No longer offensive
By Jason Cole, Yahoo Sports
August 1, 2006
JACKSONVILLE, Fla. – An oddly uncomfortable look comes across the face of Jacksonville Jaguars coach Jack Del Rio as he issues the following statement.
"This is the best two days we've had passing the ball in training camp since I got here," Del Rio said Sunday night on the second day of his fourth training camp steering the Jaguars.
So what's so wrong with that? As a former linebacker by trade and defensive devotee by current profession, Del Rio still doesn't look completely comfortable embracing the offense. Particularly an offense that appears loaded with the greatest coach-killing factor of all time.
Yes, everywhere you look at Jaguars camp, there is some stunning athlete. Reggie Williams, Matt Jones and Ernest Wilford are running around the perimeter at wide receiver. Then there's 6-foot-6 rookie tight end Marcedes Lewis, who looks every bit as sleek as his first name would portend.
In the backfield, there's the aging-but-talented Fred Taylor and the bullish Greg Jones. Then there's second-round pick Maurice Jones-Drew, a 5-foot-7, 208-pound ball of quickness. Jones-Drew put on a stunning show Sunday night, darting and slashing like, dare we say it …
"A little like Barry," Wilford said admiringly. Yes, Barry Sanders.
He said it, not me.
Finally, there is quarterback Byron Leftwich, who looks downright smooth. An admitted "fat boy," Leftwich took his conditioning extremely serious this offseason and came back looking more like a basketball player than a passer who more than fills the pocket.
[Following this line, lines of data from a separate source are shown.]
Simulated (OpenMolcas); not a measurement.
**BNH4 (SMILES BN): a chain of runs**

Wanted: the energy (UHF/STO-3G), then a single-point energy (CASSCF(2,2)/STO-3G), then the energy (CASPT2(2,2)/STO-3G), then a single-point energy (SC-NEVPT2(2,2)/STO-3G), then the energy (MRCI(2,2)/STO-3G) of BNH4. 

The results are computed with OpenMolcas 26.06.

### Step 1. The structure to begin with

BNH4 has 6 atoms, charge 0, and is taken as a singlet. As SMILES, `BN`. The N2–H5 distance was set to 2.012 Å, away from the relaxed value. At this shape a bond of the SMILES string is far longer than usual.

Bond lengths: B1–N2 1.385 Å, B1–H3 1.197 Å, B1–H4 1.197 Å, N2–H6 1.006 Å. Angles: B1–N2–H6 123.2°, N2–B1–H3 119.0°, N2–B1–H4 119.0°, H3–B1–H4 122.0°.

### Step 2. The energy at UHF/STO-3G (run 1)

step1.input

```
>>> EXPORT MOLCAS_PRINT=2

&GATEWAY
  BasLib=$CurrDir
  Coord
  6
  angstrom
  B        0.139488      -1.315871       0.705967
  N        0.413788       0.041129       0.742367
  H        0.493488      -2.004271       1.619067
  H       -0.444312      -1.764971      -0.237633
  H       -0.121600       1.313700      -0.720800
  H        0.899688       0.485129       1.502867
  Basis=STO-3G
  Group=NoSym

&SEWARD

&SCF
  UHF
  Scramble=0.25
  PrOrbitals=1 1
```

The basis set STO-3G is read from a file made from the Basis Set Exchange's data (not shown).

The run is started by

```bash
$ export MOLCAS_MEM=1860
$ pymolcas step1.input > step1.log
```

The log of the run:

"We might even run the option a little this year," Leftwich said with a sly smile.
The real question comes back to what Del Rio is willing to embrace. As a player, Del Rio watched another team build an offense that was a perfect complement to a stunningly quick defense.
In Dallas in the early 1990s, Del Rio was there while Jimmy Johnson assembled an offense around Troy Aikman, Emmitt Smith and Michael Irvin. Johnson, like Del Rio, was a disciple of defense, which was the key that helped Johnson lead the Cowboys to back-to-back titles (and a third two years after he left).
As a reminder of that, former Dallas assistant Dave Campo has been in Del Rio's ear about taking a more aggressive role in understanding the offense – to understand when it is the right time to strike. Based on last season's results, the answer to that is early.
Here are some critical facts to consider from 2005, when the Jaguars were 12-4 but were bounced in the first round of the playoffs 28-3 by New England.
In other words, if Del Rio and the Jaguars are going to get to where they hope to be, the offense will have to live up to the potential that is obvious to even the amateur observer. Del Rio then needs to learn to trust the modern football adage: You throw to score and run to win.
"There's some truth to that, but you have to earn that," Del Rio said.
Or you have to trust it. In Del Rio's case, he has an established history on defense. In his seven years as a head coach or assistant, the defenses he has overseen or worked with have finished in the top seven of fewest points allowed six times. They have finished among the top six in fewest yards allowed six of seven times as well.
But on Sunday and Monday, Del Rio spent much of his time watching the offense. He stayed out of the way of offensive coordinator Carl Smith, but he observed and studied.
There were some spectacular moments, such as a diving catch on a deep pass by Jones, a frighteningly gifted athlete. There was a smooth curl pattern run by Williams against a zone coverage. Wilford made catch after catch. Lewis was open at will. Then there was Jones-Drew, the kind of talent coaches stay up late drawing plays for.
At the same time, there were moments that looked questionable. Such as the time Jones didn't adjust well on a pass to the wrong side of his body and flailed at the ball with one arm. Or there was the 40-yard pass that Williams dropped in traffic on a pretty throw from Leftwich.
"That's one I have to go get," Williams said.
Jaguars vice president James Harris put it another way. "That's the money catch," he said.
Still, even without retired veteran wide receiver Jimmy Smith, the team's all-time leader in receptions, the Jaguars look scary if just a couple of those young guys can come through with a good performance.
In fact, Smith's absence could be just the thing to motivate some of those guys.
"We all know there are 70 catches that Jimmy got last year that are there for guys to get if they want them," Jones said. "I don't think any one guy has to get them. You're talking about replacing a Hall of Famer in Jimmy and we're all still working on it. But there's opportunity and we all realize it."